Removing a known background in presence of noise

[Starlite]

Hi all,

 

I'm trying to remove known backgrounds from some images, which is easy enough in itself -- except some of the images and backgrounds are overlaid with random "noise." I'm wondering what's a good way to get a "good enough" result.

 

The basic setup is that I have two images (screenshots from a game). The first image is the background. The second image is the background plus an overlay image. I'm after the overlay image. So I insert the second image as a layer over the top of the first image and set the new layer's blend mode to "Difference". Flatten and voila! Works a treat.

 

Trouble is, there's additional, semi-random information overlaid on both the first and second images in some cases (eg: a rain animation).

 

So, I take multiple screenshots of both images. Each will have a different noise pattern. I'd like to combine all the versions of image 1 into a base background, and all the versions of image 2 into a base overlay, but I can't figure out a good way to do it.

 

Ideally, I figured to use a "Majority Report" approach; that is, for each pixel, take the value that appears in the majority of screenshots. Or, assuming there's no identical match, take the average of the closest two values. I definitely can't see any way to do this within Paint.NET.

 

Alternatively, I figured to average the three screenshots, but I can't see that feature, either.

 

So now I'm wondering, is there a plugin that will do either of these things?

 

Or if not, is there another way to get much the same result. Assuming the background image has three versions (1a, 1b, 1c) and the overlay image has three versions (2a, 2b, 2c), maybe I could do some clever maths.

 

i) a Difference a Difference b (from top to bottom) inverts the brightness of the noise differences -- not really a solution.

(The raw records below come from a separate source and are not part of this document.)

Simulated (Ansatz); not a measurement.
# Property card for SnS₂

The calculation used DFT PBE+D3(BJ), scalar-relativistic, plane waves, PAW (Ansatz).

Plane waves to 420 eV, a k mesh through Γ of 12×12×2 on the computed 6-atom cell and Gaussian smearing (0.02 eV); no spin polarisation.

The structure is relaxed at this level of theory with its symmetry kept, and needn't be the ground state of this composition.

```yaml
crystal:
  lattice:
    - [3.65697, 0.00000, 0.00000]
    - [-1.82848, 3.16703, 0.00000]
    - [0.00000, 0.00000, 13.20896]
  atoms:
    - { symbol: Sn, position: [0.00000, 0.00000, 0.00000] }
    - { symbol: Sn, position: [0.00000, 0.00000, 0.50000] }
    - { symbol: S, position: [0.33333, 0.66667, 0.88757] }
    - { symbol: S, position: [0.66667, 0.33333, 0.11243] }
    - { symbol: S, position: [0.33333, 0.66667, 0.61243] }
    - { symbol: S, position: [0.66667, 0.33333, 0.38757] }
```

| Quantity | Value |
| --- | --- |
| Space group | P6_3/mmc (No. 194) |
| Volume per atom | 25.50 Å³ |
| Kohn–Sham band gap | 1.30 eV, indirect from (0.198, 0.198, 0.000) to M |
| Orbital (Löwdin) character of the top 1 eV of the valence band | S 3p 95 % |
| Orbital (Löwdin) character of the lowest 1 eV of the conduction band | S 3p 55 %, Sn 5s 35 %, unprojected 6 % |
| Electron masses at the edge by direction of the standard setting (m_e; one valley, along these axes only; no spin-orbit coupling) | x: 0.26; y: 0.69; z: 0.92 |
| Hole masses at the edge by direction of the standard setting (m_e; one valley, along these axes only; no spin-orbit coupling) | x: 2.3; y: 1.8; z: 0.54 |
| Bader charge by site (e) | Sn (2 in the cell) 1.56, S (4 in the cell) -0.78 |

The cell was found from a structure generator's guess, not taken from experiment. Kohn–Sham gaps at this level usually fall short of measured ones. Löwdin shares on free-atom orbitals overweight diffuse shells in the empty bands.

ii) 2a+2b+2c Difference 1a+1b+1c might result in some effective averaging, but the additions could easily clip.

iii) Something tricky with setting the opacity...

 

OK, so I'm clearly not a pro at image manipulation, and certainly not blending algebra. But I'd love to learn!

 

What do people suggest?

 

(Big thanks in advance.)

 

[MJW]

Your strategy of essentially using a median of a number of images seems like a good one, but I don't see how it can be done within PDN. Other than by using the blend modes, which don't really do what you want to do, the only way I know to have multiple images "active" at the same time is to have one in the active layer, and one in the clipboard. For the median idea to work, you need more than just two images. I can't see any way to break a median-type operation into a series of pairwise operations, though perhaps there is.

 

You could average together a power-of-two number of layers reasonably simply. Just average them pairwise. For example, for four layers, average layers 1 and 2; then average layers 3 and 4; then average the two averaged layers. To average two layers, set the opacity of the top layer to 50% and merge the layers.

 

Actually, you should be able to average three layers by setting the opacity of the lower layer to 100%, the next layer to 50%, and the top layer to 33%. The same idea should work for more layers. Just set the layer opacities to 100%/n, where n is the layer number, numbering upward.

 

For removing noise, using the mean average isn't, I would think, nearly as good as using the median.

[Starlite]

Thanks, MJW.

 

I actually had a feeling about the opacity. I haven't worked much with image manipulation (my expertise is more in compression).

 

Thanks for pointing out that setting 50% opacity is the same as averaging. I think that will give a perfectly adequate result, even if there are better theoretical options.

 

I might experiment with the 33% suggestion, but as you point out, it can effectively be replicated with three 50% blends, near enough.

 

My only other option was to write some Matlab code, and I'm not even sure if my Matlab licence is still valid, so this will save a lot of time!

 

Thanks again.

[MJW]

Three 50% blends won't produce the correct average. The last layer will get more weight. Specifically, the weights will be 25%, 25%, 50%.

[Starlite]

Thanks. I've never properly understood alpha blending.

[Starlite]

With the help of MJW's advice, I came up with an amazingly good result, which I thought I'd share.

 

What I realised was that the noise (animated snow) is almost entirely different on each image. That is, snow particles rarely overlap between images. So taking the difference between two otherwise identical images results in just the snow particles on a black background. I reasoned that this could be subtracted back from the combination of the two original images, factoring in the fact that each contributes half of the intensity.

 

So, if the two background images are BG1 and BG2:

1. Create two copies of each, as alternating layers.
2. Set the top layer to Difference mode and merge down to give BG1-BG2.
3. Set the top layer of the lower pair to 127 Opacity (50%) and merge down to give an average of the two, BG1+BG2.
4. Now set the topmost of the two combined layers to Difference AND 127 Opacity and merge down, which I'll call BG1/BG2.

The result is a superbly clean and sharp rendition of the background. Frankly, I was astonished at the quality of the result.

Repeating the same process with the foreground images, I can Difference the FG and BG results to get just the desired overlay image.

 

Analysing, step 2 creates an image of the noise (snow particles) in both layers. Step 3 gives an average of the two layers, which also halves the intensity of any snow particles that don't appear in both images. Step 4 subtracts half of the snow particles from the averaged image, effectively removing them. Of course, if there are any snow flakes that appear in the same location on both images, they won't be removed, but this can be handled with additional source images.

 

Unfortunately, I have other images where the noise is more fog-like, and I suspect this process won't work. In which case it will be back to simple averaging.

 

Nonetheless, this is exactly the kind of layer algebra that I was looking for. Yay!